Watching for Changes

Joe feels like he ready to move on to the next topic. However, he feels that stopping and restarting the server every time he made changes is bothersome. He believes there must be a solution to this problem. And yes there is, nodemon. It's a simple program that will watch for changes on his node app and restart it accordingly.

Without further ado, he installs nodemon by issuing npm install -g nodemon command to his terminal. He adds the -g flag because he want it available globally to all of his project.

So now instead of starting the server with node app.js, he uses nodemon app.js. This way, the server will restart automatically every time he made modifications to app.js (as long as not an error, which will stop the server).

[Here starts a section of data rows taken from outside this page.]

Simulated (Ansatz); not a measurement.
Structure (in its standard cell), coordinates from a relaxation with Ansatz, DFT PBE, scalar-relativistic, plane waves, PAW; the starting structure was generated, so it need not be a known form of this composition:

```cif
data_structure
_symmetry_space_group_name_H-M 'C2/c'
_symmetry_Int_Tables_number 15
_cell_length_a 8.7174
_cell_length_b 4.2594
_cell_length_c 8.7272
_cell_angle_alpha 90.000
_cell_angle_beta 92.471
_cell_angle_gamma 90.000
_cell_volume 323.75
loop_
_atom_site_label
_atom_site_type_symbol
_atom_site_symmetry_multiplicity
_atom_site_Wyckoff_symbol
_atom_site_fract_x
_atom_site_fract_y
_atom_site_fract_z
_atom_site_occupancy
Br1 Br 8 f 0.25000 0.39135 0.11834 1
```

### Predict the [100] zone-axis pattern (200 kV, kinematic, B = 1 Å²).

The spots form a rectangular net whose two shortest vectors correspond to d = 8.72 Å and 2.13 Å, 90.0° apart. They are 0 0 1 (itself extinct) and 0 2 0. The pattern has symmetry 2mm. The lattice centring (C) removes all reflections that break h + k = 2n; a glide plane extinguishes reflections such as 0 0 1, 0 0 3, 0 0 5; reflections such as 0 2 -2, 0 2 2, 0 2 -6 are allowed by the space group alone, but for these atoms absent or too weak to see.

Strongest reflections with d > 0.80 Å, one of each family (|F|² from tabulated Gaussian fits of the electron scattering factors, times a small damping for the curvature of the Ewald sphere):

Joe decides to call it a day and rewards himself with a cone of ice cream. Among all other places in his house, he chooses the living room to enjoy the ice cream. He sits there facing the open door. He likes this spot because he can rest his eyes by looking at the dancing trees across his house. His mouth busy with the tasty ice cream while his mind happily recalls what he had accomplished today. Now he knows how to include Hapi in his project, how to create a server, and how to access the server's info. He also knows how to configure the server and successfully caught its error.

But he realizes that all of those things are only the beginning. His server still does nothing even if it's active. No users except him can interact with it yet. So he decides that tomorrow he needs to learn how to make his server does something more useful than simply outputting 'Server started...'. He wants his server capable of accepting and responding to requests.